NAFCU Services Blog

May 16, 2022

New Risks and Solutions for Product Refund Liability

By Peter Krall, Vice President of National Group Markets | Allied Solutions

Product refund liability is an evolving challenge for credit unions; complying with state-by-state regulations, avoiding legal challenges, and establishing the right processes along the way. When a loan is terminated due to early payoff, repossession, or total loss, what happens to the ancillary products attached to the loan? Recently, we have seen increased regulatory pressure on credit unions to manage and oversee the refund of canceled vehicle protection products, and this has become a significant liability.

There are several misconceptions involving the process, logistics, compliance, and risks.

Why it Matters

The volume and complexity of canceled vehicle protection products should not be underestimated when evaluating the risk associated with not implementing a standard refund process.When a loan with a Voluntary Protection Product (VPP – GAP, for example) is paid off early the member may be owed a refund for the unused portion of the VPP, or in the case of a deficiency balance, the refund may be due to the lender. Repossession, charge-off, and total loss are other events that trigger the cancellation of the VPP. A typical vehicle loan may have at least one VPP attached, but there can be several VPPs on any given loan. The volume and complexity of canceled vehicle protection products should not be underestimated when evaluating the risk associated with not implementing a standard refund process.

Who Owns It?

There is also heightened confusion about who is ultimately responsible in these cases. Regardless of who sold the VPP, increased litigation is indicating that credit unions are the responsible party to issue a refund, but there’s a bright side. When a credit union takes ownership of the refund process, they can be proactive about meeting existing and potential legal requirements. This also provides a better member experience, all while strengthening dealer relationships.

How Does It Get Done?

As with all good things, the “how” isn’t always intuitive or easy. Many credit unions have been handling these refunds on an ad hoc basis, which is where the backlog, liabilities, and risks can quickly accumulate. In response to the recent increases in litigation and regulation, other credit unions have built, or are actively building, new processes and systems to solve the problem. Not surprisingly, it means additional work for back-office staff or in many cases, adding FTEs.

Key Risk Factors

Our risk management team has outlined some of the key factors to consider when setting up your process for managing these cancellation refunds.

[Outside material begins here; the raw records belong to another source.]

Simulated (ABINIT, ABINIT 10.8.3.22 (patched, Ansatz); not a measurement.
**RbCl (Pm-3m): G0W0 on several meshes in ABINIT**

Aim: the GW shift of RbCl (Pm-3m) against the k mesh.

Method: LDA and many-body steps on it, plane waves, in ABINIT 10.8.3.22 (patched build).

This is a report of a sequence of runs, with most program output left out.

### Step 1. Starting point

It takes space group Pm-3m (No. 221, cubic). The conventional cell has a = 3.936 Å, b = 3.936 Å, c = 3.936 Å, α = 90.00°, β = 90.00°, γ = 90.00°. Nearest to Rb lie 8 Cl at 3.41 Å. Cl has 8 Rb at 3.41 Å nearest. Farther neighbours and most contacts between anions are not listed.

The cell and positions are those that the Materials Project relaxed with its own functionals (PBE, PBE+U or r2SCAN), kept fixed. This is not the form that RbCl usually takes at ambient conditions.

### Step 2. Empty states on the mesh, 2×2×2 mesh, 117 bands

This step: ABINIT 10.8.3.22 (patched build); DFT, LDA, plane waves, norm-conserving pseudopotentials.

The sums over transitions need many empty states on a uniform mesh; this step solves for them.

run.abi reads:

  • Risk of error: Product refunds must be accurately reconciled, coordinated with the dealer/product provider, and delivered to the member, all without any errors in dollar amounts or timelines. Any error in this chain of events can result in additional audit attention or regulatory correction. \Risk of overburdening staff: To correctly process product refunds, it will require one dedicated full-time employee for every 200 cancellations per month. Our industry research indicates that nearly 50% of auto loans are paid off early and 60% of those have a VPP attached.
  • Risk of delays and long cycle times: Some states have specific requirements for the number of days from the time the product is canceled until the refund is in the hands of the borrower. If the appropriate timelines are not held, compliance concerns can surface.
  • Risk of harm to your brand: As noted, some credit unions are already facing litigation for failing to refund borrowers on canceled VPPs.[1] Pending litigation is costly both monetarily and for brand reputation; it can also be the recipe for negative member experiences.

Managing and Optimizing Product Refunds

Sometimes it makes sense and cents for a credit union to build a process in-house. Many credit unions are recognizing that the resource and compliance knowledge is better outsourced than built in-house. As you evaluate your risks, processes, and options, we highly recommend you engage a trusted outside partner. Choose the best partner for you, but be mindful to bring someone in to help your team navigate this challenge. As credit unions step up to take the responsibility of managing product refunds, they are reducing compliance concerns, providing positive member experience, and strengthening the image of the credit union industry as a whole.